Pipelining Loops - 2022.1 English

Vitis Unified Software Platform Documentation: Application Acceleration Development (UG1393)

Document ID

UG1393

Release Date

2022-05-25

Version

2022.1 English

Pipelining loops allow you to overlap iterations of a loop in time, as discussed in Loop Pipelining. Allowing loop iterations to operate concurrently is often a good approach, as resources can be shared between iterations (less resource utilization), while requiring less execution time compared to loops that are not unrolled.

Pipelining is enabled in C/C++ through the pragma HLS pipeline :

#pragma HLS PIPELINE

While the OpenCL API uses the xcl_pipeline_loop attribute:

__attribute__((xcl_pipeline_loop))

Note: The OpenCL API has an additional method of specifying loop pipelining. The reason is the work item loops are not explicitly stated and pipelining these loops require this attribute:

__attribute__((xcl_pipeline_workitems))

In this example, the Schedule Viewer in the HLS Project produces the following information:

Figure 1. Pipelining Loops in Schedule Viewer

With the overall estimates being:

Figure 2. Performance Estimates

Because each iteration of a loop consumes only two cycles of latency, there can only be a single iteration overlap. This enables the total latency to be cut into half compared to the original, resulting in 257 cycles of total latency. However, this reduction in latency was achieved using fewer resources when compared to unrolling.

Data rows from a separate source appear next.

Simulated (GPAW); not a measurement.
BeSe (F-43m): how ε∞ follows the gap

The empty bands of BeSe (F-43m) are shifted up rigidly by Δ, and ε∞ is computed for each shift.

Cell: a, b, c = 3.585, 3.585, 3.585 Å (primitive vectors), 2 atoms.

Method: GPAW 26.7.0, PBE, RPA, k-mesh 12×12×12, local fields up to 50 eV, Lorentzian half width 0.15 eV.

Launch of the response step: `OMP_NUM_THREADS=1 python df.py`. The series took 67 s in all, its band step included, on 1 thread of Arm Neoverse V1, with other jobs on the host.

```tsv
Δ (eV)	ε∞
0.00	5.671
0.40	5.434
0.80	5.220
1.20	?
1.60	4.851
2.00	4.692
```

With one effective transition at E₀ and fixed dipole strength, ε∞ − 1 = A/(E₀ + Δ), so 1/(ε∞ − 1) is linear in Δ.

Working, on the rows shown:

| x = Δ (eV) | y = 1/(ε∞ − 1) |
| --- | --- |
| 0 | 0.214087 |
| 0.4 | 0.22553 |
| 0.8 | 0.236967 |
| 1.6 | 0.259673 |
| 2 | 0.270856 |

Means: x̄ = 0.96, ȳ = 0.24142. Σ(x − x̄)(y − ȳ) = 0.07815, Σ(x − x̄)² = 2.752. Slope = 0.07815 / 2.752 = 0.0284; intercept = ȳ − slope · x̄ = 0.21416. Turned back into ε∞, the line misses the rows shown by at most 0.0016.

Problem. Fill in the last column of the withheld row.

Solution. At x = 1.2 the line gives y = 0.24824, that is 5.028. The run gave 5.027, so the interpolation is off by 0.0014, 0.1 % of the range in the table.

In most cases, loop pipelining by itself can improve overall performance. Yet, the effectiveness of the pipelining depends on the structure of the loop. Some common limitations are:

Resources with limited availability such as memory ports or process channels can limit the overlap of the iterations (Initiation Interval).
Loop-carry dependencies, such as those created by variable conditions computed in one iteration affecting the next, might increase the II of the pipeline.

These are reported by the tool during high-level synthesis and can be observed and examined in the Schedule Viewer. For the best possible performance, the code might have to be modified to remove these limiting factors, or the tool needs to be instructed to eliminate some dependency by restructuring the memory implementation of an array, or breaking the dependencies all together.